A sequence which is homtopy equivalent to a fibration is a fibration

Question

Suppose we have a fibration $F\to E \to B$ and a sequence of maps $F'\to E' \to B'$ and suppose we have a map between these two sequences, which commutes up to homotopy and which is pointwise a homotopy equivalence (i.e each map $\bullet\to\bullet', \bullet\in\{F,E,B\}$ in the homotopy commutative map is a homotopy equivalence).

Is there any chance that then $F'\to E'\to B'$ is a homotopy fibration? We will obviously have the homotopy long exact sequence as if it were a homotopy fibration, but will it have the homotopy lifting property?
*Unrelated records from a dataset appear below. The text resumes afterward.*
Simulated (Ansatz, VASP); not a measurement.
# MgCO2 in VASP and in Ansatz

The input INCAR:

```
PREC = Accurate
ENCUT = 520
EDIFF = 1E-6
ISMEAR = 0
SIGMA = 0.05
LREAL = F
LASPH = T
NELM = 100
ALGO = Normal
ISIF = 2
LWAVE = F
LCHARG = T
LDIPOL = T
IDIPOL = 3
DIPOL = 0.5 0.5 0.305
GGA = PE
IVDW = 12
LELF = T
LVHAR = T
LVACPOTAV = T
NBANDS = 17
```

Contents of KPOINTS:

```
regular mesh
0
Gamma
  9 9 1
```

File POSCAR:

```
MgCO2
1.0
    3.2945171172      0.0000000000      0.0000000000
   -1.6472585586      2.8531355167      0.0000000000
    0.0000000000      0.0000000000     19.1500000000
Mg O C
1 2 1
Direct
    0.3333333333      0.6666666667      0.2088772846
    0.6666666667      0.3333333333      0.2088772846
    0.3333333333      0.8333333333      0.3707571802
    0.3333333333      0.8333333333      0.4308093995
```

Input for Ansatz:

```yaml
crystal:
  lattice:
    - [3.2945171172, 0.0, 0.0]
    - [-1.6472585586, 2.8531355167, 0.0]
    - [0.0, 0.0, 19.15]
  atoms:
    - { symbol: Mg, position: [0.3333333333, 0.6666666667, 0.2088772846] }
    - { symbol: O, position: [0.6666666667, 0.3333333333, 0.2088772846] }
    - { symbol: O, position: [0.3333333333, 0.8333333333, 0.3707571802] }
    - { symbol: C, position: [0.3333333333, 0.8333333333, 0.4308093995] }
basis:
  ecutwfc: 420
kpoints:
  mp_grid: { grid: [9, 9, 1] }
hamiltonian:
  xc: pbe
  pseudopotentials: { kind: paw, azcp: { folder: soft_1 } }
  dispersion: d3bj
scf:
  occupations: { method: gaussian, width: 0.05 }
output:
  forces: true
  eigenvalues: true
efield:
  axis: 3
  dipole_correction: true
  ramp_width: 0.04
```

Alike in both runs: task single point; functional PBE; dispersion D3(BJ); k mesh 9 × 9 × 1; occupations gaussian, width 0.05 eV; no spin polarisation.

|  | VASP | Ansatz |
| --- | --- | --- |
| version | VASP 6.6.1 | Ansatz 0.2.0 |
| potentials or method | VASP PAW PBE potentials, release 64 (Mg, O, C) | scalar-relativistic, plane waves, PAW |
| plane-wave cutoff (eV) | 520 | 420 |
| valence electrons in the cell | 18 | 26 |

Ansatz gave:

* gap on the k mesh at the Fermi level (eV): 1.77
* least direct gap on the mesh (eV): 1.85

thanks in advance for your help and advice.

Answer 1

For an explicit counter-example, you can consider something like $$\require{AMScd}\begin{CD} \{1\} @>{\subseteq}>> I @>{=}>> I\\ @V{=}VV @V{i}VV @V{=}VV\\ \{\ast\} @>{\subseteq}>> CX @>{p}>> I \end{CD}. $$ Here, $CX=X\times I/X\times\{1\}$ is the cone over some space $X$, the map $i$ is given by $t\mapsto [x_0,t]$ for some basepoint $x_0\in X$ and the map $p$ is given by $[x,t]\mapsto t$. The squares strictly commute, the vertical maps are homotopy equivalences (the outer vertical maps are even identities) and the top row is clearly a fibration sequence, yet the bottom row is not necessarily so. Indeed, a fibration over a path-connected base has homotopy-equivalent fibers, yet the fiber of $p$ over $1$ is the cone point $\{\ast\}$ whereas the fiber of $p$ over any $t<1$ is a homeomorphic copy of $X$, so it suffices to choose a non-contractible $X$ to get a counter-example.

Answer 2

Let $B$ be a CW-complex, and consider the model structure on the slice category $\mathsf{Top}/B$ induced from one on $\mathsf{Top}$. Suppose given any map $p'\colon E'\to B$, with $E'$ a CW-complex as well. We can fibrantly replace $p'$ in $\mathsf{Top}/B$, giving us a fibration $p\colon E\to B$ and a trivial cofibration $i\colon E'\to E$ such that $p'=pi$. Since $E$ is then also a CW-complex and $i$ is a weak equivalence, we find that $i$ is a homotopy equivalence in $\mathsf{Top}/B$, i.e. a fiberwise homotopy equivalence. In particular, we get a homotopy equivalence $F'\to F$ between the generic fibers of $p$ and $p'$. This homotopy equivalence $F'\to F$ commutes with $i$ in an appropriate sense (for instance, if there is a preferred point $b\in B$, we can just take $F'=E'_b$ and $F=E_b$, then we have strict commutativity). But $p'$ need not be a fibration in general. This means that in the situation of your question, it is generally not true that $F'\to E'\to B'$ will be a fibration sequence.